One of the UK’s leading economists will be discussing the knock-on effects of decision-making in economic markets and how people make them in a lecture tomorrow at Cambridge University’s Faculty of Law.
One of the UK’s leading economists will be discussing the knock-on effects of decision-making in economic markets and how people make them in a lecture tomorrow at Cambridge University’s Faculty of Law.
Professor Charles Goodhart, CBE, FBA, an expert on monetary policy and financial stability, will be delivering the second in a series of biennial lectures held in memory of the economic theorist Professor GLS Shackle.
His talk will cover certain aspects of Shackle’s interest in the role of decision-making in economics, examining in particular Shackle’s challenges to rational choice theory.
Rational choice theory is the dominant model of decision making in many disciplines, including economics. It assumes that individuals make the best choice according to certain preferences and constraints, which remain the same over a period of time.
Shackle’s criticisms focused on the unlikelihood of people being able to accurately gauge the chances of a desired outcome and the problems of unexpected events.
Professor Goodhart will look at some of the recent work from scholars in the US, who have examined how people make decisions in practice and whose conclusions have, in many respects, been anticipated by Shackle decades earlier.
But he will also consider some of the ways in which Shackle’s alternative model could be revised, specifically by considering how people avoid making decisions, by making the same choices that other people have taken and by following the advice of experts.
Professor Goodhart is a member and former Deputy Director of the Financial Markets Group at LSE, where for 17 years he was Norman Sosnow Professor of Banking and Finance.
In addition to his role at the LSE, Goodhart has worked at the Bank of England as a monetary adviser. In 1997 he was appointed one of the outside independent members of the Bank’s new Monetary Policy Committee. He has written books on monetary history, policy and on financial stability as well as numerous articles.
His lecture will also form a tribute to the late Professor Stephen Frowen KSG, a long-time lecturer at Surrey University and a Fellow Commoner at St Edmund’s College who died in December last year. Professor Frowen was instrumental in setting up the memorial lectures for Shackle, a life-long friend of his.
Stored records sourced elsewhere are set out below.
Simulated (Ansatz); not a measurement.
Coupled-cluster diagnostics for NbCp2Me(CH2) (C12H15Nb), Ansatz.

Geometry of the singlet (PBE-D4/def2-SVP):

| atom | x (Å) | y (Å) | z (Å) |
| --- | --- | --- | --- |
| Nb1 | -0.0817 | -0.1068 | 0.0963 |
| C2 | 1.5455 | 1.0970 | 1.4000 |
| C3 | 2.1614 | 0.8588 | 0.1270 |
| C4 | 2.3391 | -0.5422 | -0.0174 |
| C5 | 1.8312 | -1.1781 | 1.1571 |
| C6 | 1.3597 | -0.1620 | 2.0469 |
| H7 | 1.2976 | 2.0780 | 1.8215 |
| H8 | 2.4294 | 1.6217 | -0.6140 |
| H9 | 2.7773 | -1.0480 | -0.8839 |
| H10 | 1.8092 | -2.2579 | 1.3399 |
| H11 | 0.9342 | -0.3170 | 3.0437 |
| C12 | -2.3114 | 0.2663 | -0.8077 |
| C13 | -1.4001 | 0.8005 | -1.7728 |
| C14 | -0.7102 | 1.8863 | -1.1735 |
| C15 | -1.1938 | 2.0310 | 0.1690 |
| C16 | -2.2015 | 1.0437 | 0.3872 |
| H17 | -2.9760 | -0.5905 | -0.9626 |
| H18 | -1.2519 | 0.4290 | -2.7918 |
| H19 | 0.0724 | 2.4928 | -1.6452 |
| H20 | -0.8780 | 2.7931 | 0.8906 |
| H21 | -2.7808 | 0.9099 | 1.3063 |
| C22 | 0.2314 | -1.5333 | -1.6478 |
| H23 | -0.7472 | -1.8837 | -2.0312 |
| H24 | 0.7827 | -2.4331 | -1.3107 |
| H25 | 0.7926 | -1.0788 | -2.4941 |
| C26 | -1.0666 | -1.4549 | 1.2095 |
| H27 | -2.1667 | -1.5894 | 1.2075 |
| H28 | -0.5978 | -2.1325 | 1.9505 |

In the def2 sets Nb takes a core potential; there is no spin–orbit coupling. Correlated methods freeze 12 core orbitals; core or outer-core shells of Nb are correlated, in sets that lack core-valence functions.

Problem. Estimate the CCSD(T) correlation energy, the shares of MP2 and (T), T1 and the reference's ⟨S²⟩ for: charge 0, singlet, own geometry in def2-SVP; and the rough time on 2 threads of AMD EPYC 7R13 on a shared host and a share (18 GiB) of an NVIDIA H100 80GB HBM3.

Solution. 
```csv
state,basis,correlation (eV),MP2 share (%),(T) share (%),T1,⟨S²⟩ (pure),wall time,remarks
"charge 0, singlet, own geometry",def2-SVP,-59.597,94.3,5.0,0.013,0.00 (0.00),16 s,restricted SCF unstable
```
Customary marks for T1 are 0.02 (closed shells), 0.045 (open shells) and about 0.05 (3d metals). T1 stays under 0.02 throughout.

Professor Goodhart’s lecture, Risk, uncertainty, and financial stability, is free and open to all. It will take place at 5.00pm on Thursday 6 March in room LG19 at the Faculty of Law, on the Sidgwick Site. A reception will be held following the lecture and refreshments will be provided.
Booklets containing a printed version of the lecture, and tributes and obituaries for Professor Frowen will be available at the lecture.